The latest report on poverty in Kurdistan and Iraq makes for interesting reading. According to this report, 16% of the population of the whole of Iraq is living below the poverty line and 13% of the population of the Kurdistan Regional Government (KRG). In some places, such as oil rich Kirkuk, around 55% of adults have registered to get welfare benefits from the government. We need to take this situation seriously. What is the KRG doing to resolve this epidemic?
If asked to define ‘poverty’, the vast majority of people would refer to the experience of falling below the poverty line or below a certain absolute standard of living. The World Bank, for example, uses reference points set at $1.25 and $2 per day (2005 Purchasing Power Parity terms). Using improved price data from the most recent (2005) round of the International Comparison Program, new poverty estimates released in August 2008 showed that about 1.4 billion people (one in four) in the developing world were living on less than $1.25 a day in 2005, down from 1.9 billion (one in two) in 1981. The new international poverty line of $1.25 a day at 2005 prices is the mean of the national poverty lines for the 10-20 poorest countries of the world.
According to the World Bank: “Poverty is hunger. Poverty is lack of shelter. Poverty is being sick and not being able to see a doctor .Poverty is not having access to school and not knowing how to read. Poverty is not having a job and also a fear for the future”.
Poverty can have a different meaning in Kurdistan compared to other places such as the UK, Poland and China. Poverty in China means you have to sleep rough without food but in UK you can be classed as poor although you are able to watch plasma TV and meet your basic food requirements.
Poverty in Kurdistan means no clean water, no electricity, no job, no future, no health cover, no house and having to go to the countryside to find shelter. In the south of Kurdistan the main cause of poverty is corruption and not a lack of resources. Corruption means the misuse of power and certain people considering themselves to be above the law.

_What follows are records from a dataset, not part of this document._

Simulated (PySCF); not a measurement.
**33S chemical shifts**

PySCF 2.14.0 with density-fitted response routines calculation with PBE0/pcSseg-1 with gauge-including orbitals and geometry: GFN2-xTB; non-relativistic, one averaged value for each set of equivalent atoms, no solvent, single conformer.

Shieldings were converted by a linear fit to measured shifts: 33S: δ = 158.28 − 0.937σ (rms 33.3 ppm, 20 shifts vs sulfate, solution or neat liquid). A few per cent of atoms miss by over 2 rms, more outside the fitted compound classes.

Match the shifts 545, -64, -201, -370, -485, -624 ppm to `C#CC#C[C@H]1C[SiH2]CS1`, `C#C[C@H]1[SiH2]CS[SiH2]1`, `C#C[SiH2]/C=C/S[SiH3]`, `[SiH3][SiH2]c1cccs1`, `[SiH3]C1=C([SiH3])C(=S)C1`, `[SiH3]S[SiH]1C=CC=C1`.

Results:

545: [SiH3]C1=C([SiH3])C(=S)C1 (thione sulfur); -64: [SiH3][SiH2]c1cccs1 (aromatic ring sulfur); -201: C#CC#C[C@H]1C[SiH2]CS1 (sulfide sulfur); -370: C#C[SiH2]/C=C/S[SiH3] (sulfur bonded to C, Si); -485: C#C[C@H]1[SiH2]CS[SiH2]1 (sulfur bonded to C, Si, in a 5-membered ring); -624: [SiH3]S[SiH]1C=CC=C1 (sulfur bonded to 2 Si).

We have more than 25 oil companies working in Arbil, the capital of the KRG, where they are exploring and investing in new oil wells. We have 125 members of the Kurdistan Parliament who get annual salaries of around $70,000 plus party political allowances of $30,000. to each KDP and PUK . The KRG pays strikingly high salaries to its civil servants, many of whom are selected because of their loyalty to one or other of the two ruling parties. But this is the people’s money! Each new cabinet makes promises to address these issues but nothing gets done. And, as government ministers admitted in the local elections, the Kurdistan budget is in deficit’ Infant schools are in a disastrous state. They so overcrowded, due to the lack of new building, that children can only get 3.5 hours of education per day. Yet education should be the main responsibility of the modern state.
With reference to corruption, I must praise the stand of the 25 opposition members of parliament, belonging to the Gorran movement, who recently refused to accept payments of $40,000 to buy themselves new cars at the expense of the poor people of Kurdistan. They refused on the basis that: (a) there are people in Kurdistan who cannot afford to eat and so why should MPs, as representatives of the people, have such expensive vehicles; and (b) they informed local reporters that their salaries were high enough for them to be able to afford to buy their own new vehicles. As the result $1 million of public money will be saved. Will this money be put into the correct channels of expenditure? I doubt it. We have 125 MPs but in fact we need only half of that number. The state sponsors all the political parties and events but this should not be its duty. Instead the state should focus on its responsibility for providing education and a welfare system.
Kurdistan could become the most glittering success story in the history of newly established states. Latest economic research shows that the path to economic growth can be achieved by all nations by using different economic tools and theories. Kurdistan will become a successful country when it provides the best possible education system for the new generation. The main root cause of poverty is the lack of education provision.